Lieutenant Colonel Jaren Price’s 20-year military career reads like a world atlas. He’s been a platoon leader in Bosnia and Herzegovina, a logistics officer in Germany, an intelligence officer in Serbia, Kuwait, and Iraq, and an operations officer in South Korea. Stateside, he’s had assignments in Kansas, Arizona, and Kentucky. Now he’s in the best place of all--the Puget Sound region (of course)—as the UW’s first-ever Asia-Pacific Military Fellow.

Lieutenant Colonel Jaren Price

"The UW has fantastic resources," says Lieutenant Colonel Jaren Price, the UW's first Asia-Pacific Military Fellow. Media credit: Kristina Bowman

The fellowship, based in the Jackson School of International Studies (JSIS) and funded by the Army, is a partnership between the University of Washington, the Army War College, and Joint Base Lewis-McChord (JBLM). Fellows spend a year at the UW studying the politics, history, and culture of one or more countries in the Pacific.

“Our interactions with other nations are, at their heart, visceral and human,” explains Major General William Hix, director of strategies, plans, and policy for the Army. “If you don’t understand the human aspects—the culture, the politics—everything else may be irrelevant. Having an understanding of how other people think is important. When Jaren heads back to the Pacific next year, he will be able to help senior leaders make better informed decisions and implement things in a more effective manner because of the time he spent at the University of Washington.”

The military has a long tradition of educational fellowships.  Most participating institutions have been located on the East Coast or abroad; the UW is only the second university on the West Coast with such a fellowship, joining Stanford University.
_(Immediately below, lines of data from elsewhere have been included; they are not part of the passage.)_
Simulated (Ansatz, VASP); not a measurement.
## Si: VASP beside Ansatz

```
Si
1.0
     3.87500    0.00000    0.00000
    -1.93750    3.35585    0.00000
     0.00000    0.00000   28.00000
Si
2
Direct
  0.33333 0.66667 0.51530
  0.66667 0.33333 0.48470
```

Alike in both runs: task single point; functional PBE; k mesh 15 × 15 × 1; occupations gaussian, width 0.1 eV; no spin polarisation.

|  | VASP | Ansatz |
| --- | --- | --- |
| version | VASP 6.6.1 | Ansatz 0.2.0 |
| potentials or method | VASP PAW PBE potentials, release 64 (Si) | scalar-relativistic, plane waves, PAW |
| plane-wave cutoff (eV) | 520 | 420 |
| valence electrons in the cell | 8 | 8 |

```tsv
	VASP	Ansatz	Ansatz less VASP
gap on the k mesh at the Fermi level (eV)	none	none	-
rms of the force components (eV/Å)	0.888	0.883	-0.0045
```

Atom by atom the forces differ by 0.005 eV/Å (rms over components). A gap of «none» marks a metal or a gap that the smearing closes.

...I look forward to applying what I’m learning here. I know that the connections I’m making now will be important in the future.

The fellowship grew out of a conversation between JSIS Director Reşat Kasaba and Lieutenant General Stephen R. Lanza, Commanding General of I Corps, headquartered at JBLM in Tacoma. “Stephen told me that the Joint Base is going to be central as the U.S. government pivots toward China and the Pacific Rim, and that it is important for officers to know about Asia,” Kasaba recalls. “Given the strength of the Jackson School, he thought it would be great if we could create a fellowship program here.” UW Tacoma, which has close ties with JBLM, is also part of the collaboration.

Jaren Price with Saadia Pekkanen

Jaren Price meets weekly with his faculty mentor in the Jackson School, Saadia Pekkanen. Media credit: Kristina Bowman

During his fellowship year, Price will enroll in six UW courses, speak to other classes, complete a year-long research project, and travel to Washington, DC to brief Congressional staff about his research. The focus of the research is recent changes in Japan security legislation that may significantly increase Japan’s military capabilities. Price is exploring how those changes might affect stability in the Asia-Pacific region and the role of the U.S. military in that region.

Saadia Pekkanen, Gertrud Tamaki Professor in the Jackson School, is Price’s mentor for the year, meeting with him weekly to discuss his research and to guide him toward UW resources. “It’s a two-way exchange,” says Pekkanen. “I’m able to offer the historical and cultural context, and Jaren knows about the region from an operational point of view. It’s really wonderful to engage with him on that level. It really expands my frontiers, to think about what policy changes mean operationally on the ground.”

Lieutenant Colonel Jaren Price, Major General William Hix, and Jackson School director Resat Kasaba.

Lieutenant Colonel Jaren Price (left) with Major General William Hix and Jackson School director Reşat Kasaba. Media credit: Monique Thormann

Price looks forward to using his newfound knowledge on his next military assignment in 2016. But for now he’s enjoying the Pacific Northwest and the academic immersion his fellowship provides.

“When you’re in the military and you’re around people who do the same kind of work that you do, a lot of times you tend to think alike,” says Price. “At the UW, people have very different perspectives on security, on Asia, on international relations. Just being able to listen and participate in the conversations in class is really enlightening. Beyond that, there are so many things going on at the University. Whether it’s a guest lecturer coming to the Jackson School or an ambassador coming in or all the arts events on campus, the UW has fantastic resources. My next assignment should be in the Asia-Pacific region, so I look forward to applying what I’m learning here. I know that the connections I’m making now will be important in the future."